We also shared a belief that we could do just about anything we set our minds to, very much along the lines of ‘Hey, let’s put on a show! We can use my parents’ barn…Sophie sews and she’ll make the costumes! And we’ll get all our friends to act!’ We ran a mystery-oriented theater troupe, did haunted houses for Maureen’s sister and her friends when they had parties, and much more.
We honestly didn’t know what we were doing or the odds we faced at actually pulling any of these ventures off, which gave us a wildly inflated optimism at our ability to succeed. And because we didn’t know any better, we generally did accomplish our goals. We also managed to drag friends/family and assorted actors and musicians along with our enthusiastic plans. Sometimes we made money and sometimes we didn’t. But no one ever complained, probably due to the quantity of freshly-baked treats we supplied.
So no no-one in our circle was at all surprised when Mo and I decided to make a movie. We dashed out a script in a week or so, cast it amongst ourselves and our circle of actors, found a friend who’d taken film courses at UCSD and had a video camera, and got to work. We knew nothing of lighting. We had no microphones and figured we do all the dialogue not caught in the actual filming after the fact (I’ve since learned it’s called ADR and have, in fact, done dubbing for other actors…but that’s another story). We found locations, including a B&B in Idyllwild, California, run by my ex in-laws, set up a shooting schedule, and set about filming. The film was called Passion’s Purple Prose and was about a young woman so caught up in her fantasies, she can’t recognize true love when it stares her in the face. I played the heroine and Maureen the best friend.
We filmed about two thirds of the script before the loss of our leading man (divorce/moving out of town) effectively put the kibosh on our careers as successful Hollywood writer/director/producer triple threats. I still have three videotapes stuffed full of footage. Every now and again I threaten Maureen with a public viewing.

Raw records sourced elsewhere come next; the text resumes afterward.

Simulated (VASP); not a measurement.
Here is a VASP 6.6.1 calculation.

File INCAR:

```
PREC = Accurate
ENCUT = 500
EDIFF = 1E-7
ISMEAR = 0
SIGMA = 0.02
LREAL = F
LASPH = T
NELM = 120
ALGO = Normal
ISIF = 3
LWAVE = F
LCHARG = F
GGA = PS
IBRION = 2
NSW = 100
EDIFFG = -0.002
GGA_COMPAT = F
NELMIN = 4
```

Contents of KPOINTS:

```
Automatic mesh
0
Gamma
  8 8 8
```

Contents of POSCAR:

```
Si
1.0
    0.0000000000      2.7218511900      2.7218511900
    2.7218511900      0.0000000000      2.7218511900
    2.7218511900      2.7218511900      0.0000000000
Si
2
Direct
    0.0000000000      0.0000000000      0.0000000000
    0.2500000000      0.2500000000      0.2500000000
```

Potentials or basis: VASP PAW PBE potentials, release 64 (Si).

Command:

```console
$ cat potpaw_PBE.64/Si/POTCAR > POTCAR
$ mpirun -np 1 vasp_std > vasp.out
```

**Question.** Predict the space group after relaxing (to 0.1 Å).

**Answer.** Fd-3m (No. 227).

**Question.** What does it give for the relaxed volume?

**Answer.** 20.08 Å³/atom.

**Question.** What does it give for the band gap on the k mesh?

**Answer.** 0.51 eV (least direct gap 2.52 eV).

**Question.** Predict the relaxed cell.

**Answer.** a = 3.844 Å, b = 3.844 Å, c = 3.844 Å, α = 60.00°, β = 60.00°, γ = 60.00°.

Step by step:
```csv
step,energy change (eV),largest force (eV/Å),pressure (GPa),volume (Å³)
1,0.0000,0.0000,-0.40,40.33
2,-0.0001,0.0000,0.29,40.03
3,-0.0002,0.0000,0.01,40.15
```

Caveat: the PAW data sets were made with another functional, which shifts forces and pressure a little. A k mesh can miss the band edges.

I was going through a suitcase of my old writing a couple months ago and found the script for Passion’s Purple Prose, lines of dialogue highlighted in fluorescent yellow. Re-reading the script, I both winced at some really cheesy dialogue and painfully bad jokes…and genuinely laughed at some of the humor. It had possibilities. A rewrite was definitely in order, but…it had possibilities. “Hey,” I told myself. “Let’s turn this into an erotic romance! It has good characters… they could have sex…and I could pitch it to Ravenous!” So I sent the synopsis and first 25 pages of the script to Holly, changed the name to Ripping the Bodice, and she said I could use her barn if I made the costumes!
So any of you who read RtB and are REALLY curious…come visit me in San Francisco and if you get me to drink enough wine, I might just break out the original footage.
(P.S. I’m still doing a happy dance ’cause Ripping the Bodice is currently #4 on the Top 10 list and #1 in the Contemporary Romance category.)